It used to be that private mortgage lending was a quiet and unknown type of investment for investors looking to expand and diversify their portfolio. When there were options such as the stock market, mutual funds, GICs, and other types that were considered to be the safest and most secure, why would anyone bother with private mortgage lending? But now all of that has changed. After people watched the crash of the stock market in the States, and since any type of banking products come with much scrutiny, private mortgage lending has become one of the most popular types of investing there is. And it’s benefited the entire industry, and those in it.
As more investors begin to realize the profit that’s to be made in private mortgage lending, and as mortgage rules become ever tighter at the major banks, it’s left many home buyers looking for alternative options. And today, they are turning to private lenders for financing more than they ever have before.
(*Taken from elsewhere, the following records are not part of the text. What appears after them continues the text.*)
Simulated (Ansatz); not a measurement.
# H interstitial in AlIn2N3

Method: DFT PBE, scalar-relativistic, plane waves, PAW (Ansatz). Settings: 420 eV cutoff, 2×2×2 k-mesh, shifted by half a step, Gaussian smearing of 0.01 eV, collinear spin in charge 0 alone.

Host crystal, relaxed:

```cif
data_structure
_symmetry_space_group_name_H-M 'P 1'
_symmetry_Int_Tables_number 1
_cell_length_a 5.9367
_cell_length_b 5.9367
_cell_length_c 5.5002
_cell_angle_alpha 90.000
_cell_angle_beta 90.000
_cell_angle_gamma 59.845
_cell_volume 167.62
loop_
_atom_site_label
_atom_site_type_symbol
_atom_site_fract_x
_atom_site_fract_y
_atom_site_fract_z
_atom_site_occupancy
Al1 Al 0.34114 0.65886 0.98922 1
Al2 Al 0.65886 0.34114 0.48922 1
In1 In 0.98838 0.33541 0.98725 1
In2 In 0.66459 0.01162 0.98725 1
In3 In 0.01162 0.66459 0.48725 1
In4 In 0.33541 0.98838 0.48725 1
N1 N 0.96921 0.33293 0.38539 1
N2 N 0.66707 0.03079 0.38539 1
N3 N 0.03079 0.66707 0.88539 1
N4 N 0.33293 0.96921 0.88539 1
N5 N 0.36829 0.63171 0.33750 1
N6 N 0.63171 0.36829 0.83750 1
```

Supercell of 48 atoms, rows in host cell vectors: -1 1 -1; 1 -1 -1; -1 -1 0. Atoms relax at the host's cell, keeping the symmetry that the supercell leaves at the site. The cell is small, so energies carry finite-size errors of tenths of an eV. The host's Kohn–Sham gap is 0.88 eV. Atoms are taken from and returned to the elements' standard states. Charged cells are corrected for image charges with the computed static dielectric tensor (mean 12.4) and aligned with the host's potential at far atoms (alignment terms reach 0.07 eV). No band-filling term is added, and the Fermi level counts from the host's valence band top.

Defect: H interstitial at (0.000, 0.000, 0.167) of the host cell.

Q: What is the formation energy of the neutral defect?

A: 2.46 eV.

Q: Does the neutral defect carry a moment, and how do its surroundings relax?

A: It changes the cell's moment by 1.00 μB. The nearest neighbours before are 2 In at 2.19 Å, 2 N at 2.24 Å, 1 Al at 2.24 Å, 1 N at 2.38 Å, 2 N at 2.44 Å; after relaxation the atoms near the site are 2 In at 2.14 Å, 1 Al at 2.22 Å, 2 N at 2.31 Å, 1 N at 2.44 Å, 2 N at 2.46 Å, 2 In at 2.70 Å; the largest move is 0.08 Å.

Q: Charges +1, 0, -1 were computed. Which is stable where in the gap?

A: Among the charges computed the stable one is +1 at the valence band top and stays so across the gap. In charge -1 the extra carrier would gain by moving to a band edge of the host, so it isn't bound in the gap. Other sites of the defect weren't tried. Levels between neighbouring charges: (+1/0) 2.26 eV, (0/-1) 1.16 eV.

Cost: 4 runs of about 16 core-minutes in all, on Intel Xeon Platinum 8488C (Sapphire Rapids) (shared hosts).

But there’s another reason why the industry of private mortgage lending is growing, aside from just mortgage rules and the increasing popularity of the industry. That’s investors themselves. These individuals were once happy to keep the mortgages they invested in close to home, leaving some regions saturated with private lenders while others were still very lacking in the amount of private investors available for private mortgages. Today though, investors are starting to branch out all over the country. A private investor may want to fund properties in lucrative Fort McMurray, where home prices – and therefore interest rates – are higher.
Private mortgage lending is still of course, a very personal thing. Whether or not you want to fund a mortgage across the country will be a matter of personal preference; as will how many private mortgages you want to fund. But it’s clear that private mortgage lending is one of the top investment vehicles for investors today. And if the trends are any indicator, that’s one that looks as though it’s only going to continue for many years to come.